DEPARTMNENT OF URBAN AND INFRASTRUCTURE ENGINEERING
AR–203: URBAN SOCIOLOGY
Department of Architecture and Planning
NED University of Engineering and Technology
LECTURE # 04:
TOPIC: TYPES AND FORMATS OF SOCIAL RELATIONSHIP
In social science, a social relation or social interaction refers to a relationship between two, three or more individuals (e.g. a social group). Social relations, derived from individual agency, form the basis of the social structure. To this extent social relations are always the basic object of analysis for social scientists. Fundamental enquiries into the nature of social relations are to be found in the work of the classical sociologists, for instance, in Max Weber's theory of social action. Further categories must be established in the abstract in order to form observations and conduct social research, such as Gemeinschaft and Gesellschaft i.e. Community and Society") or "collective consciousness". Disputes over the conduct of investigating social interaction relate to the core debates in sociology and the other social sciences: positivism (quantitative research) against antipositivism (qualitative research), structure against agency, structural functionalism against conflict theory, as well as the philosophy of social science itself.
FORMS OF SOCIAL RELATIONS AND INTERACTION:
Forms of relation and interaction in sociology and anthropology may be described as follows: first and most basic are animal-like behaviors, i.e. various physical movements of the body. Then there are actions - movements with a meaning and purpose. Then there are social behaviors, or social actions, which address (directly or indirectly) other people, which solicit a response from another agent. Next are social contacts, a pair of social actions, which form the beginning of social interactions. Social interactions in turn form the basis of social relations.These divisions are illustrated in the table below:
An interpersonal relationship is an association between two or more people that may range from fleeting to enduring. This association may be based on limerence, love and liking, regular business interactions, or some other type of social commitment. Interpersonal relationships take place in a great variety of contexts, such as family, friends, marriage, associates, work, clubs, neighborhoods, and churches. They may be regulated by law, custom, or mutual agreement, and are the basis of social groups and society as a whole.
Although humans are fundamentally social creatures, interpersonal relationships are not always healthy. Examples of unhealthy relationships include abusive relationships and codependence. A relationship is normally viewed as a connection between two individuals, such as a romantic or intimate relationship, or a parent-child relationship. Individuals can also have relationships with groups of people, such as the relation between a pastor and his congregation, an uncle and a family, or a mayor and a town.
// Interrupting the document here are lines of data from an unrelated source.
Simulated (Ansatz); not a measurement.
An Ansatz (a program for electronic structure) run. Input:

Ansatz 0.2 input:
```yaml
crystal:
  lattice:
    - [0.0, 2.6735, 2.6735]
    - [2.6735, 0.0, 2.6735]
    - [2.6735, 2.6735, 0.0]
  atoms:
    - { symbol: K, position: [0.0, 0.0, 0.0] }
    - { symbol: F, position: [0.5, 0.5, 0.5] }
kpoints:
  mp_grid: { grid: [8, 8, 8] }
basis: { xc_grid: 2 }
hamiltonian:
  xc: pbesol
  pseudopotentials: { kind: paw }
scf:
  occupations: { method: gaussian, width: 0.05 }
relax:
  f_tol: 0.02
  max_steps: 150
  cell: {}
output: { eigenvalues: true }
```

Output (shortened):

Finally, groups or even nations may have relations with each other, though this is a much broader domain than that covered under the topic of interpersonal relationships. See such articles as international relations for more information on associations between groups. Most scholarly work on relationships focuses on romantic partners in pairs or dyads. These intimate relationships are, however, only a small subset of interpersonal relationships.
Interpersonal relationships also can include friendships, such as relationships involving individuals providing relational care to marginalized persons. These relationships usually involve some level of interdependence. People in a relationship tend to influence each other, share their thoughts and feelings, and engage in activities together. Because of this interdependence, most things that change or impact one member of the relationship will have some level of impact on the other member. The study of interpersonal relationships involves several branches of the social sciences, including such disciplines as sociology, psychology, anthropology, and social work.
DEVELOPMENT OF INTERPERSONAL RELATIONSHIPS:
Interpersonal relationships are dynamic systems that change continuously during their existence. Like living organisms, relationships have a beginning, a lifespan, and an end. They tend to grow and improve gradually, as people get to know each other and become closer emotionally, or they gradually deteriorate as people drift apart, move on with their lives and form new relationships with others. There exists a model of relationship development that is applied to every kind of interpersonal relations. According to the model, the natural development of a relationship follows five stages:
Acquaintance – Becoming acquainted depends on previous relationships, physical proximity, first impressions, and a variety of other factors. If two people begin to like each other, continued interactions may lead to the next stage, but acquaintance can continue indefinitely.
Buildup – During this stage, people begin to trust and care about each other. The need for compatibility and such agents as common background and goals will influence whether or not interaction continues.
Continuation – This stage follows a mutual commitment to a long term friendship, romantic relationship, or marriage. It is generally a long, relative stable period. Nevertheless, continued growth and development will occur during this time. Mutual trust is important for sustaining the relationship.
Deterioration – Not all relationships deteriorate, but those that do, tend to show signs of trouble. Boredom, resentment, and dissatisfaction may occur, and individuals may communicate less and avoid self-disclosure. Loss of trust and betrayals may take place as the downward spiral continues.
Termination – The final stage marks the end of the relationship, either by death in the case of a healthy relationship, or by separation.